Who was the Deargh Dué?

The Deargh Dué or Deargh Dúth, or Dearg Dur was a Vampire said to have been originally born a mortal in Waterford during the Iron Age. Her behaviour, as an undead, stems from personal tragedy brought about by her father’s greed and ambition plus the callousness of the chieftain she was forced to marry.

Her name is said to translate from ancient Irish as the Red Thirst or Red Bloodsucker. Another version of the name is even more chilling: An Dearg Dúth it simply means The Red Black which could be interpreted as living blood that dies.

She was the beautiful only child of an ambitious nobleman in Waterford. She was striking looking, tall with long silver-blonde hair, large green eyes, and full lips. Suitors travelled from far and wide to ask for the maiden’s hand, but she was said to have fallen for a local young man of her own age but against her father’s wishes.
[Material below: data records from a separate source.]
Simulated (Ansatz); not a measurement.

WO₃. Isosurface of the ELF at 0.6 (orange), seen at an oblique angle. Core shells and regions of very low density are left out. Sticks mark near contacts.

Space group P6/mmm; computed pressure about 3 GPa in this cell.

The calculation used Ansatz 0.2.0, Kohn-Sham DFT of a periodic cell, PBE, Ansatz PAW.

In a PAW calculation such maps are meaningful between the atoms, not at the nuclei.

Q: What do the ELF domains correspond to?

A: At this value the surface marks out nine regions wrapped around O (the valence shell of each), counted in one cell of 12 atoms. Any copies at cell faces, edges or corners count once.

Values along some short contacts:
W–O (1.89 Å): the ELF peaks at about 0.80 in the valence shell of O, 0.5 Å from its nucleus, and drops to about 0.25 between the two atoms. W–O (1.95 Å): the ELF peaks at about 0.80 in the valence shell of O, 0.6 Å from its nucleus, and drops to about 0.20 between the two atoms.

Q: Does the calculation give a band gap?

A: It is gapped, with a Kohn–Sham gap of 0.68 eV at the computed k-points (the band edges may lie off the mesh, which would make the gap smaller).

Her father arranged for his daughter to marry a regional chieftain who was known to be as cruel and violent as he was rich.

The young woman suffered abominable cruelties from her husband. It was said he drove her to death in the October after they wed. The burial was immediate and without ceremony.

Exactly one year later it was said that she emerged from her grave as a neamh-mairbh hell bent on revenge. First, she visited her father and sucked all the blood from his body. It rejuvenated her. The Deargh Dué was alive.

Then she went to her husband’s fort in the neighbouring county and killed him too taking all his means and liquids.

The Deargh Dué’s bloodlust was insatiable. Over the next ten months no man was said to be safe out at night.

Eventually plans were drawn up to trick her on to holy ground and to capture her and bury her in a grave woven from both ancient and holy spells. The young man she had loved was to be the bait.

On the day in question, he called out to her. She arrived in a storm. She was so powerful the young man realised he would have to relinquish his life to stand any chance of putting her in the ground for once and for all.

He managed to wrap her in a vest of blessed twigs and pull her into the special grave. The two were covered with sacred stones and the grave filled with sand from the Three Sister rivers.

Two thousand years later and Waterford is a busy city. The place of her burial is unknown but it has been referred to as under Strongbow’s Tree.
Rumours have it that Strongbow’s body was secretly taken from Dublin and re-interred in 1177 to the place where he married Aoife where a Cathedral was built, and a tree was planted in his memory.